This post has been updated with Schumer’s and Esper’s comments.

Sen. Mitt Romney delivered perhaps the most thorough Republican rebuke of President Trump’s Syria withdrawal Thursday, calling Trump’s abandonment of the Kurds there “a bloodstain on the annals of American history.”

But while that line has gotten a lot of play, there’s something else Romney said that shouldn’t escape notice. He suggested Trump got bullied into the withdrawal by Turkey — and that he backed down.

“It’s been … suggested that Turkey may have called America’s bluff, telling the president they are coming no matter what we did,” said Romney, of Utah. “If that’s so, we should know it. For it would tell us a great deal about how we should deal with Turkey, now and in the future.”

Romney then returned to the idea that Turkish President Recep Tayyip Erdogan might have given Trump an ultimatum that was met with acquiescence.

“Are we so weak and inept diplomatically that Turkey forced the hand of the United States of America? Turkey!?” Romney said. “I believe that it’s imperative that public hearings are held to answer these questions, and I hope the Senate is able to conduct those hearings next week.”

Romney is elevating an idea that hasn’t gotten enough attention, though it appears to have been confirmed by Defense Secretary Mark T. Esper and Trump himself in the days before Romney’s remarks.

The Washington Post reports that Sen. Charles E. Schumer (D-N.Y.) said Trump copped to this in their contentious Oval Office meeting on Wednesday. Schumer said Trump recalled Erdogan told everyone “we’re going to go in whether you want it or not.”

Esper, too, seemed to indicate Sunday that Erdogan told Trump that Turkey was going in regardless.

“The first thing that we understood — I’ve understood from my counterpart, Secretary [of State Mike] Pompeo … and certainly from President Erdogan, is they were fully committed to doing this, regardless of what we did,” Esper told “Fox News Sunday.”

“We thought [the withdrawal] was prudent,” Esper added. “It was my recommendation. I know the chairman of the Joint Chiefs of Staff agreed as well. We should not put U.S. forces in between a Turkish advance.”

Esper reiterated the point later: “I think they were fully committed. That was what I took from my conversations with my counterpart, the chairman of the Joint Chiefs of Staff took from his, Secretary Pompeo from his.”

Most of the theorizing about what happened has focused on the idea that Trump got rolled by Erdogan, who has been pitching the idea that Turkey could take over the fight against ISIS in northern Syria for a long time. The possibility that Trump gave away the farm because Erdogan was particularly convincing or because of something else — Trump’s business interests in Turkey, his desire for Middle East withdrawals, etc. — is a well-trafficked theory among Trump’s opponents.

But whether that is true, it seems Trump basically got told what was going to happen and essentially let Erdogan dictate the terms of a withdrawal. We are talking about a relatively small country forcing the hand of the United States and the supposed dealmaker in chief.
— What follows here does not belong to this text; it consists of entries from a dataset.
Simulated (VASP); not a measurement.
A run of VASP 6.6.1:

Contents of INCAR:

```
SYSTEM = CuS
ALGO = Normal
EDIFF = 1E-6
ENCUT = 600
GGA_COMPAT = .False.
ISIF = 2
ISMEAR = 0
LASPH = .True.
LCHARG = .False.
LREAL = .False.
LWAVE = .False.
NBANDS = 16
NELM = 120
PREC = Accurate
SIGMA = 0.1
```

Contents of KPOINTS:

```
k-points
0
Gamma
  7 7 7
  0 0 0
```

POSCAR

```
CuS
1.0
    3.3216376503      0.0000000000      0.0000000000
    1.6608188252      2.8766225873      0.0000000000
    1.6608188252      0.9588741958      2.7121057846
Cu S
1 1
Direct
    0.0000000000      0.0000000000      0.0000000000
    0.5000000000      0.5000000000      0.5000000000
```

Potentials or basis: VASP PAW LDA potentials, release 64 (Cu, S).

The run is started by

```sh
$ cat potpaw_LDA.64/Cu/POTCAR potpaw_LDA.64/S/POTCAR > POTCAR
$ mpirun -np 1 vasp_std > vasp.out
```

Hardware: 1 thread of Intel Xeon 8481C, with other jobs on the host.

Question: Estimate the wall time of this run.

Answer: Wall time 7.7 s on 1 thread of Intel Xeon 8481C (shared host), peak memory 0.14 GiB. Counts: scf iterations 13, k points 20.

And in retrospect, it makes sense that’s how it went down.

Trump spoke with Erdogan the day he abruptly announced the withdrawal. He also may be entering his final year as president, and Turkey has long wanted to go after the Kurds in northern Syria. If you’re Erdogan, you know that the next president almost definitely won’t be so amenable to your plans for the region. You’ve also been pitching this idea more softly for two years without getting your desired U.S. withdrawal. So why wouldn’t you eventually play this card? It might be a bluff that Trump could call and you’d come to regret, but it might also be your last, best chance to get a compliant U.S. president. And this is an issue of major emphasis for Turkey, which views Syria’s Kurdish fighters as terrorists who constitute a clear and constant threat to it.

But exactly how this was communicated is important. Esper’s confirmation is secondhand and suggests this is his understanding. But we don’t quite have the full story.

Romney is now calling for hearings on it. Other Trump critics have called for the release of what Trump and Erdogan said on that call, similar to the release of the call with Ukraine’s president.

The White House certainly won’t want to disclose what was said. But we’ve seen with Ukraine that pressure can force disclosure. And at the very least, it seems fair to ask whether Turkey dictated a U.S. withdrawal — because, as Romney says, that says a lot about the relationship.